Kash Patel was arrested twice in his youth in alcohol-related incidents, including a 2001 public intoxication case when he was a college student and a 2005 arrest for public urination after leaving a bar. The details emerged from a letter he wrote in 2005 about disclosures on his Florida Bar application, a document that was part of his personnel file at the Miami-Dade Public Defender’s Office.
Patel, now the ninth director of the FBI, said in the letter that the 2001 arrest came after he attended a home basketball game at the University of Richmond in Virginia and helped lead cheers. He wrote that he had two drinks before police arrested him, and said he paid a fine after the incident. Days later, according to NBC News, he was found guilty on a misdemeanor charge.
He also described the 2005 arrest, which happened after he left a bar while he was a law student at Pace University in New York. Patel wrote that he and a friend had been walking home when they were arrested for public urination, adding, “In a gross deviation from appropriate conduct, we attempted to relieve our bladders while walking home.” He later paid a fine in that case as well.
The letter had not previously been reported. It was written in 2005 per instructions from his employer, after Patel had been admitted to the Florida Bar and was working at the Miami-Dade Public Defender’s Office on a $40,000 salary. In it, he said both incidents were not representative of his usual conduct and hoped the board would view them as an anomaly. He also apologized for his improper behavior to the board and the community at large.

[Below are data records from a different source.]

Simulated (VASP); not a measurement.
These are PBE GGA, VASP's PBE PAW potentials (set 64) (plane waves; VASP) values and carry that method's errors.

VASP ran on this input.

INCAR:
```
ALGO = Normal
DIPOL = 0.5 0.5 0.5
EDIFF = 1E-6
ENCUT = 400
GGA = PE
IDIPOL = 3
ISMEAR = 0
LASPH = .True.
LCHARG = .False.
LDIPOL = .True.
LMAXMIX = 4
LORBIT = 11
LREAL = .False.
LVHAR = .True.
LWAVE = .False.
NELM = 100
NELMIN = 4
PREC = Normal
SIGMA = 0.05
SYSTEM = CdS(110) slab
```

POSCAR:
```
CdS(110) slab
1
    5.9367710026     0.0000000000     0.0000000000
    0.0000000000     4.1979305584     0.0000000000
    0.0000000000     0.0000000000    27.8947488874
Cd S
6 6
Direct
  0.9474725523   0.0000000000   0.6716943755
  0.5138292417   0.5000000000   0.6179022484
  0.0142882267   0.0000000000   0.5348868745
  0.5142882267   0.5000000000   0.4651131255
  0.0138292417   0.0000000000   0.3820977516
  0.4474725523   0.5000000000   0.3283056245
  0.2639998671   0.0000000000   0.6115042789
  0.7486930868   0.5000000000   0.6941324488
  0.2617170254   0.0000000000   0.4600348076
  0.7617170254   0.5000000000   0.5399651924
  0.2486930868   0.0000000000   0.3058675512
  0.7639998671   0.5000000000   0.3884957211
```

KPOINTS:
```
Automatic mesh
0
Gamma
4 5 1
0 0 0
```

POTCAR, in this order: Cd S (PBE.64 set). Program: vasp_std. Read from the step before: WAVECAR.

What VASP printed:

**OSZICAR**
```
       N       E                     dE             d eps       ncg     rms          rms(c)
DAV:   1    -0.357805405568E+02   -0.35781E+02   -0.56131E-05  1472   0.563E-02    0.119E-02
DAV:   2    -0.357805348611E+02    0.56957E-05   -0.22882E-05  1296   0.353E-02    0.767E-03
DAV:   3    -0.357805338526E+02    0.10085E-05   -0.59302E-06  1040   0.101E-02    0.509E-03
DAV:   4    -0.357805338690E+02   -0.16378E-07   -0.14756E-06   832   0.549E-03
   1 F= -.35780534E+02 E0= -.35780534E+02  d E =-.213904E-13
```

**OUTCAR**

The new reporting comes as questions swirl around whether drinking is affecting Patel’s leadership at the FBI. His spokeswoman, Erica Knight, said his background “was thoroughly examined and vetted prior to him assuming this role,” and called the criticism an attempt to undermine a process that had already deemed him suitable to serve. Patel reached the bureau’s top job about 20 years after writing the letter, turning the long-buried episode into fresh scrutiny over a public record that sat in a personnel file until now.
What the newly surfaced letter makes clear is that Patel did not hide from the arrests when asked to explain them. He acknowledged them, apologized for them and asked the Florida Board to treat them as an exception. The larger question now is not whether the incidents happened — they did — but how much political weight they carry as the FBI director faces renewed attention over his personal history.